The Women’s World Cup: A Whole New Ball Game

It was by accident that I happened to switch on to Nigeria v Sweden in the women’s World Cup. The matches usually kick off around midnight and there had been no great advance publicity. Also, I had only briefly watched the women’s game before, a number of years ago, when I was in the presence of blokes who were outdoing one another with a series of ancient sexist gags .Frankly, it seemed to me to be more or less a slower version of the men’s game with less physical contact, more a participant than spectator sport.

Early in the Nigeria game something happened which was, to a follower of the men’s game, truly remarkable. A corner was taken and the defenders didn’t grab the shirts of the opposition, the forwards didn’t manhandle the goalkeeper, there was no spitting, obstruction, or blatant cheating. Now as anyone who watches Premier League football will know, such behaviour is perfectly normal, indeed apparently essential. It is a blight on the game. Offences, which anywhere else on the pitch would be sanctioned with a red or yellow card, go unpunished. Referees, The FA, FIFA treat this as an acceptable part of the game. Well, someone hasn’t told the ladies.

The result is astonishing. Women’s football is a different game. There are still fierce challenges but there is room for skill to flourish. It is like the men’s game before it was corrupted by money. It is, in many ways, played with a Corinthian spirit that seemed to have long vanished. Many followers of tennis prefer the women’s game, disliking the often relentless baseline slogging of the men. The guile and finesse of the ladies game give it something a little different. Perhaps women’s football can find a similar place.

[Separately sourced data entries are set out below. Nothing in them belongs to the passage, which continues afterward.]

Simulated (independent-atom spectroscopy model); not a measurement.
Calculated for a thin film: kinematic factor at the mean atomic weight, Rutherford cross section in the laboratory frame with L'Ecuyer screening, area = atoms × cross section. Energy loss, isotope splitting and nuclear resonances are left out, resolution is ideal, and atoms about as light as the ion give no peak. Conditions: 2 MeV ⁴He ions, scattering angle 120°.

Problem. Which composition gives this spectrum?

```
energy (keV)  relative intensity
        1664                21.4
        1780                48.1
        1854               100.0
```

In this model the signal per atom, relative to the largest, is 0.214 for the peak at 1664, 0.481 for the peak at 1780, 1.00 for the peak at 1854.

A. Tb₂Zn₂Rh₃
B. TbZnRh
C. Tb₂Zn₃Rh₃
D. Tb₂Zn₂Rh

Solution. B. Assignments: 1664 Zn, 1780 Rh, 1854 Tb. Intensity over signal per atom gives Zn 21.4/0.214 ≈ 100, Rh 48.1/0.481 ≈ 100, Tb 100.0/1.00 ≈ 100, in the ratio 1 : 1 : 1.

I did of course wonder why the women seemed happy to adhere to the rules. I put this to an amateur woman footballer of my acquaintance. Why are women so much less likely to dive, cheat, feign injury? Are they playing under different rules perhaps? Or maybe the administrators will simply not tolerate it? Her response was simple.”We’d be embarrassed”. Well, of course they would, who wouldn’t? Actually, the majority of male professional footballers.

So, why are the indulged, lavishly rewarded, averagely talented journeymen of the Premier League so utterly shameless? Why did the recent abject, spineless surrender of England’s under 21 men cause them no embarrassment. No doubt much of it is to do with money. When poor Laura Bassett scored that freakish own goal that put the England women, undeservedly, out of the world cup she was subjected to vicious abuse on social media. Someone suggested she should go and kill herself. The underperforming under 21s suffered similar comments yet I suspect Laura was much more hurt. You see, Laura lives in the real world. Winning the world cup meant something that money can’t buy. For the men, they simply returned to the parallel world of the professional male footballer where they have enough money to stick in their ears and drown out reality.

However, surely that’s not the whole story. Just maybe gender has a part in this. The England women’s coach believes that this world cup will be a catalyst for the women’s game. I think he may be right. I suspect that somewhere in Ireland there are ten year old girls, encouraged by proud dads, kicking a football around, who will in ten years time be earning fortunes playing football. Will money change them? Of course it will. Not in the same way, I believe. There will never be the same tribalism in the women’s game. The followers of the Manchester Belles will not be attacking the fans of Everton ladies. At heart, though, the future women professionals will, I hope and believe, retain a cynicism about football that is essentially female. They will not see their sport as a noble occupation that justifiably earns them millions but as a fundamentally ludicrous way to earn a living.